Britain’s four biggest banks are set to report combined annual profits of about £33 billion this year - higher than the windfall taxed North Sea oil and gas sector.
Rising interest rates are forecast to swell profits at HSBC, Lloyds Banking Group, NatWest and Barclays, who all release Q3 results next week.
The scale of their profits, based on analysts’ predictions in today's Times newspaper, could bolster the case for Hunt, the new chancellor, to hit the industry with higher taxes.
Profit predictions
City analysts expect Lloyds to unveil third-quarter pre-tax profits of £1.8billion and for its annual profits to amount to £7.2billion.
NatWest is forecast to have earned £1.3billion in the three months to September 30 and £5billion for the year.
Barclays, which also has a big business in the United States, is estimated to have made pre-tax profits of £1.8billion in the quarter, rising to £6.9billion for the 12 months to the end of December.
HSBC makes most of its money in Asia and is expected to generate annual profits of $16.1billion this year.

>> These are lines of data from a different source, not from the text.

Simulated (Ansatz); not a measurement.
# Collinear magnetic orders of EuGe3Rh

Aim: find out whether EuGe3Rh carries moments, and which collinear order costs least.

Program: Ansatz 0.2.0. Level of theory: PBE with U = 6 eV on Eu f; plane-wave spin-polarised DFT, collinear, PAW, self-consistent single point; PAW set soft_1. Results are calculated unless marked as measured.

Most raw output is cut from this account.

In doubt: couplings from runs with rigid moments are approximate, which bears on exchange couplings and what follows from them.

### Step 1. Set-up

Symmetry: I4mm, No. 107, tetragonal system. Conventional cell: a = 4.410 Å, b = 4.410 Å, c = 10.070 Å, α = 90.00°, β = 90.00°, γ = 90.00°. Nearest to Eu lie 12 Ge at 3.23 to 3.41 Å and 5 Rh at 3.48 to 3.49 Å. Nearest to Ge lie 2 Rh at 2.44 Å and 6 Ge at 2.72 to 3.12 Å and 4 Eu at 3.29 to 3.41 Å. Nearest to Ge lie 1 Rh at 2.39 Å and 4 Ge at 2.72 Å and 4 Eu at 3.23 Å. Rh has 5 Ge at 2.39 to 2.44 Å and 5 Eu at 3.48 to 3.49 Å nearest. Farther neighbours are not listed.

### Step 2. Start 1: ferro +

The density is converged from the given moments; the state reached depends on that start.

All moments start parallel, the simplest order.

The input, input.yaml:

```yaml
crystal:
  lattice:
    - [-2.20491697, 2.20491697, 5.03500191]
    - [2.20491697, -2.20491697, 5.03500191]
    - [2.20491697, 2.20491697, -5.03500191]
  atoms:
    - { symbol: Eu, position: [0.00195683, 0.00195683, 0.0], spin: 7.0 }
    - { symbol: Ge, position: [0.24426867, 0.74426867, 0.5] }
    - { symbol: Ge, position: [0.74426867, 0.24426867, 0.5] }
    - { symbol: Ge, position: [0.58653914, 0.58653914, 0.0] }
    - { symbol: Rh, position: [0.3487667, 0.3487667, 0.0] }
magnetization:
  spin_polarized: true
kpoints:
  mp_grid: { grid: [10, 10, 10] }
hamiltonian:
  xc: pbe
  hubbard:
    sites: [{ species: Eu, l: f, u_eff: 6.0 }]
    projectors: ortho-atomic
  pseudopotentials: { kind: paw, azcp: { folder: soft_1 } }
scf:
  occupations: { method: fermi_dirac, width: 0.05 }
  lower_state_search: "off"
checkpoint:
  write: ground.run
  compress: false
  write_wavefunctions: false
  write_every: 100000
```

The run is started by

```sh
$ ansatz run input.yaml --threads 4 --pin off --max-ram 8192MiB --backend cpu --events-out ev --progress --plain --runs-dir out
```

Russ Mould, Investment Director at AJ Bell, said: "UK banks have shown tentative signs of an upturn and that could prove a powerful combination when added to accelerating loan book growth."
He added: “It may well be too soon for the UK banks to comment on the recent economic and political turmoil, but shareholders and analysts will look to any guidance given for the fourth quarter and full-year 2022 figures to see if events in Westminster are starting to have an impact on the real world.”
Trouble on the horizon
However, there may be trouble on the horizon for UK banks
A surge in bad debts as rising interest rates saddle homeowners with more than £50bn of added mortgage payments, an analyst has warned.
Ed Firth, a banking analyst at Keefe, Bruyette & Woods, told the Daily Telegraph that higher rates will push many borrowers into “dangerous territory” and result in higher impairments for Britain’s lenders.
While higher borrowing costs boost banks as they can charge more for lending, they also threaten to drive up defaults as loans become more expensive to pay back and economic activity slows.
Mr Firth said: “Higher rates are better for returns, but only if achieved in a calm, predictable manner. They need to be just right - not too hot and not too cold.”